Mark:
I'll answer Marc and Dan together here. Marc didn't address my questions
but Dan does.  So, Marc, what's your take on the Red Sea, the walls of
Jericho, et al?  Did they happen as described?

Dan's answer has a hint of "When the Israelites say they crossed over the
Red Sea on dry ground while the Egyptians perished, what really happened is
that the Israelites found a path around on the north but the Egyptians got
bogged down in quicksand."

Dan:
Close, but no. What I believe happened was that Israel was _guided_, by
God, through that area, and the Egyptians either were not, or were guided
to their destruction. Your comment seems to imply that God's involvement
was not necessary; to the contrary I know that He was directly involved in
their movement.

Mark:
Dan, if the Israelites conquered Jericho without the aid of a miracle as
you hint, then in what way did God help them?  Didn't they just accomplish
it all on their own?

Dan:
In what way does God help you day-to-day without the aid of physical
miracles? I don't believe that they accomplished it "all on their own". I'm
not disputing that God helped them - I know that He did, but I think that
He most likely helped them the same way He helps us today - through the
Holy Ghost.

Mark:
I hope that isn't what you are trying to say, Dan and Marc.  If you really
do believe that the Red Sea parted by the power of God, then I don't
understand your point.  I already understand the symbolism and the
principles taught by that actual events.  So I haven't disagreed with you.
I just haven't heard you say, "Yes, of course the actual event happened as
described".  Instead, you seem to be waffling.

Dan:
I'm saying that it should not be absolutely _necessary_ for God to have
parted the Red Sea, a'la Charlton Heston, to have a testimony that He
guided the Israelites across it. The fact that He helped them cross the Red
Sea is literal, but the exact means described may or may not be symbolic,
and shouldn't be the basis for a testimony of His power. Could He have done
it? Without a doubt. Was it absolutely necessary for Him to prove His power
to the Israelites in that specific way? Perhaps for them, but not for me.
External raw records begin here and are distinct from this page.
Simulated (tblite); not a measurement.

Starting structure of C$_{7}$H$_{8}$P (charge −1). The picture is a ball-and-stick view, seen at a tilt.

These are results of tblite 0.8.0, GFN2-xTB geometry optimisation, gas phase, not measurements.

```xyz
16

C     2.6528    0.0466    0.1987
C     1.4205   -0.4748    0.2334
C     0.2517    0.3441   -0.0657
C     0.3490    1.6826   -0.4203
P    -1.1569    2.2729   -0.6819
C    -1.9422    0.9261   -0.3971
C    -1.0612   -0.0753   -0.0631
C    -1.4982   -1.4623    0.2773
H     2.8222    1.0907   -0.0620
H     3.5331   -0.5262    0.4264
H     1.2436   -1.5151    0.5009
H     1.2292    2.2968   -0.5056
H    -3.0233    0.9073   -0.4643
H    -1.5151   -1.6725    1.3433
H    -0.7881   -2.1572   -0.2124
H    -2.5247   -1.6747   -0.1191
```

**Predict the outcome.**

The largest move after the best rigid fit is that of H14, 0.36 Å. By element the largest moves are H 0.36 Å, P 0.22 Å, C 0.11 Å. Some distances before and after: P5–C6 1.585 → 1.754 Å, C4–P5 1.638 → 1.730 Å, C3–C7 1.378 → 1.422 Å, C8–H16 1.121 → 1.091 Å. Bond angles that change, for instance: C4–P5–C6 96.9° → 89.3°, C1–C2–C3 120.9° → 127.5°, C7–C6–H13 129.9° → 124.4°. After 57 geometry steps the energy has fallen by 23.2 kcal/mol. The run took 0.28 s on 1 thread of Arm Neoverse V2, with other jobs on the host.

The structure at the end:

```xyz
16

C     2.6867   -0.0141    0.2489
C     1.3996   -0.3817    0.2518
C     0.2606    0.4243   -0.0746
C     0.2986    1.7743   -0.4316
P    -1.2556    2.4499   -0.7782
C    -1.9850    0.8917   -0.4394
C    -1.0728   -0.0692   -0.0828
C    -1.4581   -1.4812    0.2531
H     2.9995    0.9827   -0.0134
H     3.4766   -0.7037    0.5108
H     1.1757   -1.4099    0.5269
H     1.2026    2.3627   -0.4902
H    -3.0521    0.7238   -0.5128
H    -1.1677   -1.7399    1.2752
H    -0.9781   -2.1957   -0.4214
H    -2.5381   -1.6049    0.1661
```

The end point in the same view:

I also don't see this as "waffling" - just the opposite in fact. Whether He
split the waters, or lifted the land, or caused the wind to blow the waters
out of the way, or simply guided them through on a path that only He could
see; the exact means He choose doesn't detract from my testimony that He
_did_ move them from one side to the other. I'm not going to say "Yes, of
course the actual event happened as described", because it really doesn't
matter. If it did, great; if not _so what_. I refuse to stake my testimony,
and relationship with Him, on whether the biblical description of an
ancient event is symbolic or not - I am concerned that people I care about
might reject the Holy Ghost over it though.